Tuesday, August 31, 2010

Watching for a Hurricane

Hurricane Earl Approaches

The last few days my thoughts have been on the impending Hurricane Earl. It is supposed to hit the East Coast. I am worried. We in central Virginia have reason to be worried. Seven years ago, another hurricane came inland here and it was devastating. So anytime a hurricane is headed up the East Coast we are all on alert. And while the prediction currently is that it will stay offshore, anything as big and as powerful as a hurricane can make a several- hundred- mile shift in direction rather easily. So we are worried. Preparations are being made. Relatives are being contacted. Prayers are being said. Fortunately, I am not too worried about Buckshot, my horse, as he is at a very good boarding farm, with lots of other horses, and a very secure stall/turn-out barn that will give him good shelter if needed. I sure hope this thing passes by and stays out at sea.

Weekend Riding

Hurricane aside, Buckshot and I had some great times this past weekend. On Saturday, we did our round pen work, and he was very responsive. I swear he can read my fingers now! He also finally cantered all the way around, in one direction. I was very proud of him! The other direction, which is his weaker one, didn’t work so well. But I was pleased with his effort. When we then went to the arena, we practiced our exercises and patterns. I tried something new and added the canter to two of our patterns, and they went great!

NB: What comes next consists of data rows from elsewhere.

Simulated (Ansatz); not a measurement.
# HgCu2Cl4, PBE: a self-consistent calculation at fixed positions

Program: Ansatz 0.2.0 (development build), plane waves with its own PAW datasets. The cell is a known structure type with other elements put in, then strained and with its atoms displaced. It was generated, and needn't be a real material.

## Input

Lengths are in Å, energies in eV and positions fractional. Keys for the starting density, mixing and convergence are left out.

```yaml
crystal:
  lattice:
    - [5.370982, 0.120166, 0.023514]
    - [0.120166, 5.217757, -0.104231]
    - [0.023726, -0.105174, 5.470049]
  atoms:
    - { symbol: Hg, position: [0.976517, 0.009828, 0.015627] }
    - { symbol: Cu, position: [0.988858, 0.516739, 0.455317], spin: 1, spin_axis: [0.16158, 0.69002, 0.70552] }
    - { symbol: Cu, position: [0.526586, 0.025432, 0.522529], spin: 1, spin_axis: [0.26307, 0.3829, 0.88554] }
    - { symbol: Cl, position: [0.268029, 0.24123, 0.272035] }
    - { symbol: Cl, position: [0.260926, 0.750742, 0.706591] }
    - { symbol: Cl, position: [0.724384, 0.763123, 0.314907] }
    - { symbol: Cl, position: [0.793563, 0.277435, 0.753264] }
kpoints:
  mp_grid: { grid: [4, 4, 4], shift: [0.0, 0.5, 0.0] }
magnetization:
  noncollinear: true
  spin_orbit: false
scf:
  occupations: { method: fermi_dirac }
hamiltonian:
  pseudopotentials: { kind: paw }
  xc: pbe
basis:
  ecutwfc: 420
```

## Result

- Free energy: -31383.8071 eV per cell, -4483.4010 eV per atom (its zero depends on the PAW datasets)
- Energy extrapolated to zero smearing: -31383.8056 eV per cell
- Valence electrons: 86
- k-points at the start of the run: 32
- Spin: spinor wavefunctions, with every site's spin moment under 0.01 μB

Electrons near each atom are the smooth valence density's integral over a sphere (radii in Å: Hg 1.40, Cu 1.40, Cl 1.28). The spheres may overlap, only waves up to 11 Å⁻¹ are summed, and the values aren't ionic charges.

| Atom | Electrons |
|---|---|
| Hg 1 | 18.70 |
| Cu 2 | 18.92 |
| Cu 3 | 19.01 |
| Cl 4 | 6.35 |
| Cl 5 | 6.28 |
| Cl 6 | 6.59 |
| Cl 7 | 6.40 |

We then went on the trail with several other riders. At one point, nearby hay balers could be heard. They sounded like huge monsters, crashing their way through the woods. Buckshot thought they were coming right for him, and would eat all of the horses on the trail, so he got very, very nervous. His energy quickly approached panic level. In front of us was a rider on a new horse for her, so I didn’t want Buckshot to run into them. We were surrounded by dense woods, so running through the brush wasn’t a good idea. So I quickly jumped off of him and led him by hand. It took him several minutes to relax and realize it wasn’t his day to be eaten. We walked the rest of the way. I tried at one point to move him next to an upside down water tub, to try and remount him, but he wasn’t cooperative. So we walked back to the arena. Then the class walked through a harvested cornfield adjacent to the farm. Buckshot had never ridden in this area, but he remained calm and didn’t get nervous. Overall, a great day.

On Sunday, it was beastly hot and humid again. Oh, will this weather never end!! I am so tired of it. Although Buckshot and I worked in the round pen again, I didn’t work him as hard, due to the humidity. We had an okay time in the arena. His energy level was low in general, which I guess is to be expected on particularly hot and humid days. Still, I was a bit disappointed in our canter circles in the arena. Whether it is due to my aids, my riding, or him, Buckshot didn’t want to stay at the canter on a circle. So I have asked the BO for more private lessons. I need her expertise to tell me what I am doing right, or wrong. And how I can cue him more effectively. Or if it will get better just with continued practice.

After riding, the farm was focused on getting a load of hay into the barns. So it was a long, hot, tiring Sunday. Do the horses know how much work we humans go through for them? (smile) Certainly they are worth it. But it is a lot of work to keep the hay in store for their eating pleasure (smile).


Anonymous said...

Getting off and hand-walking can be just the trick to help calm a nervous horse on the trail - good thinking!

Carol said...

Sounds like you're doing REALLY well. Good work with the canter, and you handled the horse eating baler incident beautifully (it can be scarey when they are on the verge of panic).

Grey Horse Matters said...

Glad to hear that you're making progress with the canter. Sometimes it's really hard to get it down. I think you did the right thing hand walking him, now he knows he can depend on you to save his life from man-eating hay baling dinosaurs.

I don't think they know just how much work we do to keep them safe and happy. But I'm sure they'd notice if it stopped, not that it ever will.